Re: Bus error question...

Ralf Baechle <ralf@xxxxxxxxxxxxxx> · Tue, 3 May 2005 12:18:57 +0100

On Mon, May 02, 2005 at 01:55:08AM +0200, peter fuerst wrote:

> this question is posted here in the hope, it will be picked up and answered
> by some of the <*@*engr.sgi.com> gurus, i apologize to the other members of
> this mailing-list for annoying them with it as well ;-)

They've sold their souls to the evil empire.

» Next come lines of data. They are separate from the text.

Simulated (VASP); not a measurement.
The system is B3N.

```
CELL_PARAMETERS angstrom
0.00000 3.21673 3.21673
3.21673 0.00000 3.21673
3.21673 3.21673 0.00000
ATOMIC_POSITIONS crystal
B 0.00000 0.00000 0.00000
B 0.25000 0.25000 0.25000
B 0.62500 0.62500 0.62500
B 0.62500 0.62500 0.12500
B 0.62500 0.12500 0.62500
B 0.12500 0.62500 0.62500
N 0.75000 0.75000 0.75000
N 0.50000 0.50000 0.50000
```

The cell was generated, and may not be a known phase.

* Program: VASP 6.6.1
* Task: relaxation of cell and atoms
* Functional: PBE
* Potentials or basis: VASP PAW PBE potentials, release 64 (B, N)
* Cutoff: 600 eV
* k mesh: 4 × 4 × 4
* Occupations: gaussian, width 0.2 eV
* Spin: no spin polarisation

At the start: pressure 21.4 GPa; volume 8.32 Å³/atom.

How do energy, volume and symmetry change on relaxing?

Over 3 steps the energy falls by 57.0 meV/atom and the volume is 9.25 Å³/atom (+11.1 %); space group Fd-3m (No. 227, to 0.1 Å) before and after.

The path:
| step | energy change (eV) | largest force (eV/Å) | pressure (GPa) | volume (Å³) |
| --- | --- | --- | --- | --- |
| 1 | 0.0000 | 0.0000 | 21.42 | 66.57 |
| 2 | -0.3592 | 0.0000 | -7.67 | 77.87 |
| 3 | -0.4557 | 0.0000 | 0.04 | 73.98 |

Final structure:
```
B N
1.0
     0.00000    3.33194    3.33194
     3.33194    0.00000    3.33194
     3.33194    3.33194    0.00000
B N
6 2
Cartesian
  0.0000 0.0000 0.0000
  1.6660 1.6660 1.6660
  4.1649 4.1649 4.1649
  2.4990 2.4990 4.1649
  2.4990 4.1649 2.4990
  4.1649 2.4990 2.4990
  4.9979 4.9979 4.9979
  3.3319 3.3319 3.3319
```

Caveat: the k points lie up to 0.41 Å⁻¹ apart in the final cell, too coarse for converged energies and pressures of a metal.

> Is it save to assume, that memory bus errors (mc cpu_error_stat & 0x400) on
> IP28 - due to R10k's precise exception model - can be asynchronous only when
> caused by an aborted (misspeculated) instruction ?
> The R10k manual, experiences with spurious bus errors and experiments with
> "real" and speculated loads/stores seem to suggest this.
> Moreover, could it be enough to recognize the bus error as asynchrounous,
> when the exception code in cp0_cause doesn't say "Instruction bus error
> exception" (6) or "Data bus..." (7), but "Interrupt" (0) ?  (i.e. without
> analyzing the instruction at epc and register contents)
> 
> Rationale for this question: if a memory bus error can reliably be identified
> as originating from a misspeculated memory access, it would be possible to get
> rid of the myriads of cache barriers before *loads* (stores will remain
> protected by cache barriers anyway) again, and spending some thousand machine
> cycles on analyzing a bus error every three days of uptime is clearly more
> efficient than having a cache barrier in kernel code every seventeen
> instructions...

Supposedly cache barrier instructions on the R10000 are relativly cheap
but so far due to the lack of a need we haven't actually benchmarked that.

As I recall the issue loads would still fetch the line from memory
which in case of DMA buffers could result in stale data unless a cache
flush is being performed after the DMA as well.

  Ralf